Anybody with kids and anybody without kids who doesn’t own a washing machine knows how much of a bummer washing clothes can be. It’s not cheap, it’s not usually convenient, and when you aren’t able to get clothing washed you can feel pretty awful about yourself. Former principal Dr. Melody Gibson at Gibson Elementary School in St. Louis, Missouri, found herself at a loss as to why her (mostly low-income) students were suffering such low attendance rates. They had free or reduced lunches. What else was holding them back?
In talking to parents, Gunn discovered that many didn’t have easy access to washing machines. Or if they did have machines, they couldn't always use them because they couldn’t afford detergent, or their electricity had been shut off. For these families, laundry had to take a backseat to more pressing needs such as food and rent.
It turned out that when students didn’t have clean clothes, they often stayed home from school out of embarrassment. Logan, an eighth-grader, spoke about how difficult it is for others to understand his problem: “I think people don’t talk about not having clean clothes because it makes you want to cry or go home or run away or something. It doesn’t feel good.”
She went to Whirlpool and asked them for a washing machine and dryer. She invited students that had missed more than 10 days of school to wash their clothing. The program quickly became larger, with Whirlpool sending 16 machines to schools in St. Louis.
“After just one month, we saw an impact,” Gunn tells CityLab. The more long-term results of the program have actually been remarkable. The first year saw over 90 percent of tracked students increase their attendance, with those most in need of the service averaging an increase of almost 2 weeks. Teachers surveyed reported that 95 percent of participants showed more motivation in class and were more apt to participate in extra-curricular activities. The results support research demonstrating that chronic absenteeism isn’t because of kids’ lack of smarts or motivation, but is largely due to coming from a low-income household.

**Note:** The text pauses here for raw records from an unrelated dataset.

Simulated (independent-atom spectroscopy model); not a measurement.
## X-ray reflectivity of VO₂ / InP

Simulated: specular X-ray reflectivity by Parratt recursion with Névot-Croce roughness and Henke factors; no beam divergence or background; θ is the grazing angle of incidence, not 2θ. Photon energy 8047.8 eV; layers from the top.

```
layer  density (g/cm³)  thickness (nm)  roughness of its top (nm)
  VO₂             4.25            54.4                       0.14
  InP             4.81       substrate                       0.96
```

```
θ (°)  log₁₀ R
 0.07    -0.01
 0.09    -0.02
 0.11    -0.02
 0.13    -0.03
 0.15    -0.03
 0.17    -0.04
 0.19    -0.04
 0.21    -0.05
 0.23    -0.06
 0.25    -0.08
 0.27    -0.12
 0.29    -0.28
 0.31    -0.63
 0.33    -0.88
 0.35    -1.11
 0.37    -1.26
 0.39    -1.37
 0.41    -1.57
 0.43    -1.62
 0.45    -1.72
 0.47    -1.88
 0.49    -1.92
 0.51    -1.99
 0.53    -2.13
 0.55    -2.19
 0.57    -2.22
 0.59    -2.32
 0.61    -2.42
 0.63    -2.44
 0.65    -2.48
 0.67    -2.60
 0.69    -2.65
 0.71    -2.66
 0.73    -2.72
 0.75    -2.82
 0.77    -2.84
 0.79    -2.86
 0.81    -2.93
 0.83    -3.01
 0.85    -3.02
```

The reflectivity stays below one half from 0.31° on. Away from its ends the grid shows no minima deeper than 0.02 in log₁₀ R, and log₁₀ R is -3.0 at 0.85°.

Income inequality affects us in every aspect of our lives. The mountain of stress and the logistics of being impoverished can be so overwhelming and disheartening it is difficult to explain it to someone who has never experienced it. Whirlpool is expanding its program to Baltimore and Nashville. Many other schools around the country have reached out to them for similar services. When you hear about school funding getting cut along with food stamps and other social services, just remember this: there are elementary school-aged children sitting around in dirty clothes because they cannot afford to wash those clothes. This program is a good one and does good things and while it provides relief to many, it is not a solution to our more profound problems of income and social inequality.